Second archbishop of the baltimore, Maryland Archdiocese, president of Georgetown College, Washington, D.C.; b. Port Tobacco, Maryland, Oct. 15, 1746;d. Baltimore, June 18, 1817. Neale was born of an old Maryland family, son of William and Anne Neale. At about the age of 12, he was sent to Europe to obtain his education under Catholic auspices, a privilege he could not enjoy in the colony. After his course at St. Omer's in French Flanders, he entered the Society of Jesus on Sept. 7, 1767. At the time of the suppression of the Society in 1773 he was a priest and still engaged in the study of theology. He then went to England and from there to Demarara in British Guiana as a missionary.
In 1783, Neale returned to Maryland and was assigned to the mission of Port Tobacco. When the yellow fever plague of 1793 in Philadelphia took the lives of Lorenz Graessel, who had been named coadjutor bishop of Baltimore, and Francis Anthony Fleming, OP, Neale went to Philadelphia and was soon named its vicar-general by Bp. John carroll. During Neale's ministry in that city, he met Miss Alice Lalor and helped her to found the first community of Visitation Nuns in the U.S.

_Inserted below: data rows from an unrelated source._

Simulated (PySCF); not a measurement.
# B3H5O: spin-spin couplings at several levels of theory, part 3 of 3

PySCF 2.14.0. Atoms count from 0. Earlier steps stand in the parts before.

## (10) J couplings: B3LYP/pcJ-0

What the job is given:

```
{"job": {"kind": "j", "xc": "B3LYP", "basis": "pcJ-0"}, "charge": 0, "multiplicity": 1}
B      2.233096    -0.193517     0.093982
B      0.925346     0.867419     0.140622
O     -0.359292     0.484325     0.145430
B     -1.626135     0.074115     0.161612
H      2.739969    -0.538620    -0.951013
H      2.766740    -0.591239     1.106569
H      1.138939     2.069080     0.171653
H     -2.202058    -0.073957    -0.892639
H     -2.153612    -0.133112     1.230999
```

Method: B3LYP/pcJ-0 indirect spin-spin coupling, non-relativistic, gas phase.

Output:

In 1798, Carroll called Neale to the presidency of Georgetown College. While retaining this post, he was selected as Carroll's coadjutor and was consecrated bishop of Gortyna in the procathedral of St. Peter's in Baltimore on Dec. 7, 1800, the first time this ceremony was performed in the U.S. Neale joined Carroll in 1803 in writing to Gabriel Gruber, superior of the Jesuits in Russia, to present the petition of the former Jesuits to be joined with the Society of Jesus still existing in White Russia. Moreover, Neale's support of this project continued until the viva voce restoration was effected in 1806. He likewise rejoiced with the Jesuits at their final and complete restoration throughout the world in 1814.
On the death of Carroll, Dec. 3, 1815, Neale succeeded to the metropolitan See of Baltimore, receiving the pallium from Pius VII the following year. One of his first acts was to request from the Holy See the formal approval of the Visitation community at Georgetown. His episcopate was sorely tried by schisms in Philadelphia and Charleston, South Carolina. Burdened by these troubles, he sought a coadjutor and selected the Sulpician, Ambrose Maréchal. The latter's appointment as titular bishop of Stauropolis on July 24, 1817, came about a month after the archbishop's death. Neale is buried in a crypt beneath the altar of the convent chapel of the Visitation Convent in Georgetown, Washington, D.C.
Bibliography: m. brislen, "The Episcopacy of Leonard Neale," Historical Records and Studies of the U. S. Catholic Historical Society of New York 34 (1945) 20–111. p. k. guilday, The Life and Times of John Carroll, Archbishop of Baltimore, 1735–1818 2 v. (Westminster, Md. 1954). a. m. melville, John Carroll of Baltimore (New York 1955).